Our Curator of Visual Art, Liz Waring on creating our new display at the Graves Gallery, On the Face of It: Photographic Portraits for Sheffield's Collection.
‘…there is something dramatic about the job of permanently recording the features of a human being. It is the theatre brought to everyday life, the ordinary routine of existence is broken, and the tension is heightened.’ Photobiography by Cecil Beaton
In the twenty-first century we are constantly being bombarded by photographs. On Twitter and Facebook we can experience events almost instantly as their stories unfold. In tabloids and magazines we can watch celebrities live out their lives in front of the lens. So is there still a place for the photographic portrait, a staged and perhaps less ‘real’ moment in a person’s life? I believe so.
These images may not be ‘caught in the moment’ reality, but they can perhaps tell us more about the sitter and how they wanted to be perceived - as well as more about the photographer and what they were trying to achieve. Some wished to be associated with their professions; as a sculptor, as an actress - while others were captured at home drinking tea, with no reference to their work at all. The skill of the photographer cannot be overemphasised here, each with their own technique and way of perfecting that iconic photographic image.

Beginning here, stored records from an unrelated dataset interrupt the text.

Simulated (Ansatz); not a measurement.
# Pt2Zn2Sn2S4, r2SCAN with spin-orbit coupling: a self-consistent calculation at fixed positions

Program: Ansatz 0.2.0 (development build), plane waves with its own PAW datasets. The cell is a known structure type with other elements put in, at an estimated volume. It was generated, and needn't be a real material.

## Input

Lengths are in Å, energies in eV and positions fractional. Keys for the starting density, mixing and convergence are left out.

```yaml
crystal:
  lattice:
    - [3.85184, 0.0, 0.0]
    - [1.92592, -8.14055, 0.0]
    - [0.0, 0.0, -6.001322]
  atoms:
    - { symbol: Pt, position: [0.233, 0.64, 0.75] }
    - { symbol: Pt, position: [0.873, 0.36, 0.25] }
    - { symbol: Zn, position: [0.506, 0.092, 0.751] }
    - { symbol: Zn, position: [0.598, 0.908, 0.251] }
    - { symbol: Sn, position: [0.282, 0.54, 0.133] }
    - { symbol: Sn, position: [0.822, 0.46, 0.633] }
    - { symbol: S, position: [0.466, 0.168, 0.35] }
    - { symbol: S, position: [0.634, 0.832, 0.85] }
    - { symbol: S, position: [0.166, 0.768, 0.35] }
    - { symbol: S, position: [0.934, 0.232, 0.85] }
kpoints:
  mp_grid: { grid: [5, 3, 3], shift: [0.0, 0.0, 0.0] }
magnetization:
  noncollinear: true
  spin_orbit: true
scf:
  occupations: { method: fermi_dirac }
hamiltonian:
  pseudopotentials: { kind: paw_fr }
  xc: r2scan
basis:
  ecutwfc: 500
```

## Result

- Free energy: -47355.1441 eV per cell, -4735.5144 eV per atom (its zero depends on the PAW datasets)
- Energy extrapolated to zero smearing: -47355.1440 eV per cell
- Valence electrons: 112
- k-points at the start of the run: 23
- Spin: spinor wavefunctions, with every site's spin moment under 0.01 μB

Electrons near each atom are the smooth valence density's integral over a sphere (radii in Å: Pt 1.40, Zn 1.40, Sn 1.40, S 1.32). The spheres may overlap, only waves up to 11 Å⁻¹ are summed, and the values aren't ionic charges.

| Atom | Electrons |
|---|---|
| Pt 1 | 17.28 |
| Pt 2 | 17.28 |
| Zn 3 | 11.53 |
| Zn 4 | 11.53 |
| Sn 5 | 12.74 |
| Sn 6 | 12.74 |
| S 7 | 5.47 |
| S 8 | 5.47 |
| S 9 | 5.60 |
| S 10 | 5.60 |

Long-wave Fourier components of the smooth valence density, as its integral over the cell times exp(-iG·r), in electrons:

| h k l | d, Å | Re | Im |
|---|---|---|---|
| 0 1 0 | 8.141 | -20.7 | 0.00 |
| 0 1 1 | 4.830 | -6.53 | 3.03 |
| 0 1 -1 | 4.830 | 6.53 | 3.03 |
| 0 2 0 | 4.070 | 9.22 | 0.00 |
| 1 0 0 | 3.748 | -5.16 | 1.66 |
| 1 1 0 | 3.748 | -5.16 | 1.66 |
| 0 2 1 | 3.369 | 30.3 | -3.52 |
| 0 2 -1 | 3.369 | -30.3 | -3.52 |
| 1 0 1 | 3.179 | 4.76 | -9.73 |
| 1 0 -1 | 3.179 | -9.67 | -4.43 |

Cecil Beaton’s work is the total opposite to the candid tabloid shot. Instead of capturing a spontaneous moment in a person’s life, he creates a carefully lit stage set which instead complements the sitter’s personality, revealing more about them than a quick snap could capture.
Ida Kar on the other hand gives us clues about the subject’s life, often surrounding them with the tools of their trade or their work, or even something specific to that person, such as Stanley Spencer’s umbrella - which he apparently took with him everywhere. Her sittings were quick, often only half an hour compared to the full day Beaton could spend. Her photography was art and she was quite rightly described as ‘An artist with a camera’. She was also instrumental in getting photography recognised as an art form, at a time when it was still considered documentary.
Jane Bown used a more photojournalistic technique in her portraits, using an old camera and the available light around her. Her photographs are consequently more straightforward and naturally posed. Like Bown, Brassaï also used natural light, and often took his photos at night. He developed a technique for taking photographs in the most difficult places with hardly any light, resulting in dramatic, beautiful shots.
All the photographs in this display are black and white, and are all works of art in themselves. Each has its own beauty - in composition, pose and light. There is something about photographs, some magic quality that I can’t quite put my finger on…
‘… there are some textures, some visual impressions, some aesthetic moods, that no other means of representation yet discovered can render with such delicacy, such accuracy or such dramatic distinction.’
On the Face of It: Photographic Portraits from Sheffield's Collection continues at the Graves Gallery until 30 Novemeber 2013.